Equal voting rights in the criminal justice system


Nationally, people of color make up nearly half of incarcerated people (Porter, 2020). This is a staggering statistic compared to the overall percentage of people of color in the United States – 23.7% of the population (Jones et al., 2021). Without a doubt, our country’s justice system is flawed, due to racial disparities caused by mass incarceration and community over-control. Moreover, unequal voting rights for convicted felons and inaccessibility for those held in prison awaiting trial undermine democracy and make reform difficult. Therefore, in order to preserve the democracy of the United States, it is crucial to grant convicted felons equal voting rights.

Moreover, the emancipation of criminals will instill in them the determination not to re-offend after their release from prison. With this idea in mind, researcher Mandeep Dhami (2005) states, “Allowing prisoners to vote…can strengthen their social ties and commitment to the common good, thereby promoting legally responsible participation in civil society”. This proves that allowing convicted felons to vote will provide them with connections to their communities outside of prison. These social connections will help criminals regain their sense of purpose and self-esteem. Also, in the article “Many in Jail Can Vote, But Exercising the Right Is Not Easy,” Matt Vasiligambros (2021) quotes Marlena Jentz, the first deputy executive director of Cook County Jail in Chicago. Jentz says, “If we want to play an important role in bringing people back to our communities as stronger citizens, there’s no better way to do that than to vote. This first-hand account of the issue further explains how allowing incarcerated people to vote will strengthen their character by involving them in the democratic process. It is obvious that many people take their right to vote for granted, but giving those rights to prisoners will make them feel that their contributions to society are important, which can lead them to readjust in prison. That being said, equal voting rights will give criminals a greater chance of reentering society as refined citizens and not committing additional offences.

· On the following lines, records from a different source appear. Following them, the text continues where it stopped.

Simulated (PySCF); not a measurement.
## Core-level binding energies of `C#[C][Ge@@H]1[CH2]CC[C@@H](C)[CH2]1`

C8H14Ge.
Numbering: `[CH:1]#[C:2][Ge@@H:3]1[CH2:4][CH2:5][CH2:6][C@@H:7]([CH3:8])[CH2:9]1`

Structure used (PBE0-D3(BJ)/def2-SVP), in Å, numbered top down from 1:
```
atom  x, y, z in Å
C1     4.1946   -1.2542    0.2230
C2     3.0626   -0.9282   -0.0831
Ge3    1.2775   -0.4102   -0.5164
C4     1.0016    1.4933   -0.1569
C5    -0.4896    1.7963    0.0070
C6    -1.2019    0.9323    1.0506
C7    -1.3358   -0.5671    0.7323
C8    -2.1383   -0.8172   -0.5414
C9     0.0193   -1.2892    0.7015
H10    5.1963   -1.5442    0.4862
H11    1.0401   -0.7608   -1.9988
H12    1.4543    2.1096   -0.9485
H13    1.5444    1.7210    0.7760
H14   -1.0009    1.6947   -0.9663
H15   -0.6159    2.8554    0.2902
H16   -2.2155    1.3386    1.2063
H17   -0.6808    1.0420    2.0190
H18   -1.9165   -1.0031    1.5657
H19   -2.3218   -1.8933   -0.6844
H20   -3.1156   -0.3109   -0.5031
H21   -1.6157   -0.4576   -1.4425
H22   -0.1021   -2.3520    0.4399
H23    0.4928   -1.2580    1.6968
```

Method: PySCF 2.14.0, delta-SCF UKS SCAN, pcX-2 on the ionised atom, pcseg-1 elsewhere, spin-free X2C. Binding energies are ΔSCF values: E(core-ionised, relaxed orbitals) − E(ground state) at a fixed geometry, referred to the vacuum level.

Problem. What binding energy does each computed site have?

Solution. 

Second, disenfranchising inmates silences their voice in politics and limits reform within correctional institutions. According to journalist Chandra Bozelko (2019), “The fact that inmates have so little political power has allowed them to be victimized and killed in poorly run institutions”. This highlights how the prison population is often overlooked and treated as less than human. Denying the right to vote will leave prisoners without a say in the laws surrounding prison reform, even though those laws will have a direct impact on their lives. Bozelko (2019) further asserts that “because incarcerated people lack political power, many politicians have deemed them unnecessary”. Therefore, the impact of disenfranchisement on inmates is significant, as their lives are seen as worthless, simply due to their previous offences. This state of mind leaves very little room for prisoners to readapt. Furthermore, Dhami (2005) states: “Denying prisoners the right to vote is likely to undermine respect for the rule of law since citizens who cannot participate in law-making are unlikely to recognize their authority . This shows that disenfranchisement of prisoners not only threatens democracy, but will ensure that politicians will not be held accountable for their actions. As such, giving felons the right to vote will allow them to be heard by political leaders, which will ultimately help lead prison reform efforts.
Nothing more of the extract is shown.